You fuckers are out of your minds, getting long ahead of a June jobs number. Didn’t you assholes see the crisis unravel in May and June? Logic dictates, as business owners read the headlines coming out of Europe, they were tentative about bulking up the work force. Now that we have reengaged sanity, I expect the market to do nothing less than shatter into one thousand different pieces aka “fall by 1,000 points” from yesterday’s close. It’s not that big a deal, in the whole scheme of things. Plus anyway, most of you are hardly managing any money at all. You certainly will not miss it when it is gone.
As for me, I harbor a high level of disdain and resentment for this market. When I look at my screen, I do not laugh or cry. Actually, aside from the occasional sneer, I am emotionless when it comes to investing. My wife calls me catatonic. I believe I am preparing for the after-life.
On a personal level, I am making some money today; but expect to make a great deal more in the days and weeks to come. Let me remind you how awful the month of September is for investors. Could you imagine how befuddled investors will become, following a 1,000 point rally—when the whole cake starts to crumble—during the time of year (Fall) when stock market crashes are most prevalent? Why, it’s almost worth paying to see.

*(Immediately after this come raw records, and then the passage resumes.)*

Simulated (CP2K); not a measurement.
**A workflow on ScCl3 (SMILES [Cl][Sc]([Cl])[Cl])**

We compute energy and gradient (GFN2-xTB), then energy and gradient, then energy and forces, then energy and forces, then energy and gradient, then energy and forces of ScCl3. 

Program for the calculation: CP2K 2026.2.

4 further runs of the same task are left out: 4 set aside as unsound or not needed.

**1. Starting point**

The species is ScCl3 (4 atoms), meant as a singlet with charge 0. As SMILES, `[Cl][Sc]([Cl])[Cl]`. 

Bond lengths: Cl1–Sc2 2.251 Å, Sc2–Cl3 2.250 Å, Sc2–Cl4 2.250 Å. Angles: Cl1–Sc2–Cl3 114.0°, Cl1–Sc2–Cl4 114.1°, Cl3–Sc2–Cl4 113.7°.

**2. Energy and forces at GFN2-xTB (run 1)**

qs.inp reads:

I hope you understand now: the recovery of the U.S. economy is nothing more than a sham. While it’s true, earnings are robust and commodity prices have risen, there are counter-balances, such as your house, your electronics, clothes and other discretionary items that are enduring margin erosion.
In closing, you should all rejoice, for Senor Tropicana did it again, despite all of your ill wills and flagrant comments; I spit on your person.